Exact Detection Thresholds and Minimax Optimality of Chatterjee's Correlation Coefficient

Recently, Chatterjee (2021) introduced a new rank-based correlation coefficient which can be used to measure the strength of dependence between two random variables. This coefficient has already attracted much attention as it converges to the Dette-Siburg-Stoimenov measure (see Dette et al. (2013)), which equals $0$ if and only if the variables are independent and $1$ if and only if one variable is a function of the other. Further, Chatterjee's coefficient is computable in (near) linear time, which makes it appropriate for large-scale applications. In this paper, we expand the theoretical understanding of Chatterjee's coefficient in two directions: (a) First we consider the problem of testing for independence using Chatterjee's correlation. We obtain its asymptotic distribution under any changing sequence of alternatives converging to the null hypothesis (of independence). We further obtain a general result that gives exact detection thresholds and limiting power for Chatterjee's test of independence under natural nonparametric alternatives converging to the null. As applications of this general result, we prove a $n^{-1/4}$ detection boundary for this test and compute explicitly the limiting local power on the detection boundary for popularly studied alternatives in the literature. (b) We then construct a test for non-trivial levels of dependence using Chatterjee's coefficient. In contrast to testing for independence, we prove that, in this case, Chatterjee's coefficient indeed yields a minimax optimal procedure with a $n^{-1/2}$ detection boundary. Our proof techniques rely on Stein's method of exchangeable pairs, a non-asymptotic projection result, and information theoretic lower bounds.

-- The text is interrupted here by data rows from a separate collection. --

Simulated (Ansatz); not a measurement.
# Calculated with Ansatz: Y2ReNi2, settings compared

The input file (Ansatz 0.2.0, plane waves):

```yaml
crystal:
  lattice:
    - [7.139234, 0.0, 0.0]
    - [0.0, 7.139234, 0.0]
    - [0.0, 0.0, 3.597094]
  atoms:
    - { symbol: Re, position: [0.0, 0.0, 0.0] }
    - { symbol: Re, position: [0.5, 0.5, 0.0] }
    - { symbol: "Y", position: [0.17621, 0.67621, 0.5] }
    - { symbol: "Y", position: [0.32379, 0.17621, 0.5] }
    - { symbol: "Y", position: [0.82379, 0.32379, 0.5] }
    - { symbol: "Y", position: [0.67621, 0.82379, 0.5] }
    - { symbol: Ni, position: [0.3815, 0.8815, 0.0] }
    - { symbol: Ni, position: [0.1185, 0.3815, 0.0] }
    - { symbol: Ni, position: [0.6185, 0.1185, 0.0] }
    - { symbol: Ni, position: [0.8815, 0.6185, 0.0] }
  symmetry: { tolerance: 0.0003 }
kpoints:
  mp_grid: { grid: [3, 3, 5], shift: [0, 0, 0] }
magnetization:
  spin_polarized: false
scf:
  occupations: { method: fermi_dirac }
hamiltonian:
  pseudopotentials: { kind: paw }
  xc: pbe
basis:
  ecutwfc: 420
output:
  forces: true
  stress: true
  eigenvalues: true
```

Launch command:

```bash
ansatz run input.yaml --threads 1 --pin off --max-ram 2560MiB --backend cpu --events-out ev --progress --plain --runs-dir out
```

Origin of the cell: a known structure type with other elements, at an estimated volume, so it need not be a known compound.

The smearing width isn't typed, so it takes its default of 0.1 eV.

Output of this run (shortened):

翻译：近期，查特杰（2021）提出了一种新的基于秩的相关系数，可用于度量两个随机变量之间的依赖强度。该系数因收敛于德特-西堡-斯托伊梅诺夫测度（见德特等（2013））而备受关注——该测度在变量独立时取值为$0$，在一变量是另一变量的函数时取值为$1$。此外，查特杰系数可在（近）线性时间内计算，因而适用于大规模应用场景。本文从两个方向拓展了对查特杰系数的理论认知：（a）首先，我们考虑基于查特杰相关系数的独立性检验问题。在备择假设序列收敛于（独立性）原假设的任意变化情形下，我们推导了该系数的渐近分布。进一步，针对收敛于原假设的自然非参数备择假设，我们得到了一类通用结果，该结果揭示了查特杰独立性检验的精确检测阈值与极限势函数。作为该通用结果的应用，我们证明该检验的检测边界为$n^{-1/4}$，并显式计算了文献中常见备择假设在检测边界上的局部极限势函数。（b）随后，我们利用查特杰系数构建了非平凡依赖水平的检验方法。与独立性检验形成对比的是，我们证明在该情形下，查特杰系数能提供具有$n^{-1/2}$检测边界的极小极大最优程序。我们的证明技术依赖于斯坦因可交换对方法、非渐近投影结果以及信息论下界。